Unauthorized DHCP servers can cause real problems in a network by allocating incorrect or conflicting configuration information to clients. For example, an administrator or power user might install and start a DHCP server, unaware that one or more DHCP servers already exist on the network. There was previously nothing to prevent this "rogue" DHCP server from starting. Windows Server 2003 addresses that potential problem.
The Active Directory (AD) stores a list of authorized DHCP servers. When a Windows Server 2003 DHCP server in a domain starts, it attempts to determine whether it is listed as an authorized server in the AD. If it is unable to connect to the AD or does not find itself listed in the AD as an authorized server, it assumes it is unauthorized and the service does not accept DHCP client requests. If the server does find itself in the AD, it begins processing client requests.

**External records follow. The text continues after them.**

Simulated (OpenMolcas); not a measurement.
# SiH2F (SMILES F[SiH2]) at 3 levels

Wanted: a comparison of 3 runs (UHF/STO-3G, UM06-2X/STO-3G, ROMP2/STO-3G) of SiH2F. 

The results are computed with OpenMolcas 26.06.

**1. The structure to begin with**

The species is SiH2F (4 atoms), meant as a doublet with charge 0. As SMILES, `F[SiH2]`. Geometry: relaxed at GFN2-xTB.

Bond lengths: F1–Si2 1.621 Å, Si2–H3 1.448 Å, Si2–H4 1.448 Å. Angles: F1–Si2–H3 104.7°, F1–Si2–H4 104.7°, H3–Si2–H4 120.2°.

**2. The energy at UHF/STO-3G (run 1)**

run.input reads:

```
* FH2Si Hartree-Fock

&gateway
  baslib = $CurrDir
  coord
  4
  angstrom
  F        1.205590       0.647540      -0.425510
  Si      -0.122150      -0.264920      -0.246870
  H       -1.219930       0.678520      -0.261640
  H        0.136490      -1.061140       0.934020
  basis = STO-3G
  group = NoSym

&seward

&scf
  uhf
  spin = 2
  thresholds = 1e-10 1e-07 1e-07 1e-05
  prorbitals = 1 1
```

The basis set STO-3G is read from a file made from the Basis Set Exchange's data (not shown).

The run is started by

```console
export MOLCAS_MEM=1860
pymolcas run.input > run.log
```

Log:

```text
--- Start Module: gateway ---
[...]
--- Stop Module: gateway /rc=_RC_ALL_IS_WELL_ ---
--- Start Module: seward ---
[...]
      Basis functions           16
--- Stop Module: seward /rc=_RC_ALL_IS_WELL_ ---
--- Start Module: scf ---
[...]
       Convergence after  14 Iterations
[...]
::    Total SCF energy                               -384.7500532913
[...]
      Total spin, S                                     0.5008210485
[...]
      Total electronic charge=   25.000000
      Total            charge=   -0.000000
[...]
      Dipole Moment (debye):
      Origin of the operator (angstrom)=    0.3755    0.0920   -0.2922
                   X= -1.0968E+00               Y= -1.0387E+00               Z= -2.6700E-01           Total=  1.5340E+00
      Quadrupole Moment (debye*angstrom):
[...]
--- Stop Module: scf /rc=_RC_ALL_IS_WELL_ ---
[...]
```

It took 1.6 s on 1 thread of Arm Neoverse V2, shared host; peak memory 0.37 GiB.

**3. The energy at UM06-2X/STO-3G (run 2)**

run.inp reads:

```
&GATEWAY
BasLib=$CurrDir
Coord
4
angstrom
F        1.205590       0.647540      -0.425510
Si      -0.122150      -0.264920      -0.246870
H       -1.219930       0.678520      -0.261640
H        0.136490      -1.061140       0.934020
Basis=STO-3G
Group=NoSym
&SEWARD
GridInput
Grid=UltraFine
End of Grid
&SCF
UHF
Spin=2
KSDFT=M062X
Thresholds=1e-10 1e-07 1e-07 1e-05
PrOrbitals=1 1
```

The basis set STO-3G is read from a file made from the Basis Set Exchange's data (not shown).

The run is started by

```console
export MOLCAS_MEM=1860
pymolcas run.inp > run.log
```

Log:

Workgroup DHCP servers (standalone servers not belonging to a domain) behave somewhat differently. When a workgroup DHCP server starts, it broadcasts a dhcpinform message. Any domain-based DHCP servers on the network respond with dhcpack and provide the name of the directory domain of which they are a part. If the workgroup DHCP server receives any dhcpack messages from domain DHCP servers, the workgroup server assumes it isn't authorized and does not service client requests. If a workgroup DHCP server detects no other servers or detects only other workgroup DHCP servers, it begins processing client requests. Therefore, workgroup DHCP servers will not operate on a network where domain-based DHCP servers are active, but they can coexist with other workgroup DHCP servers.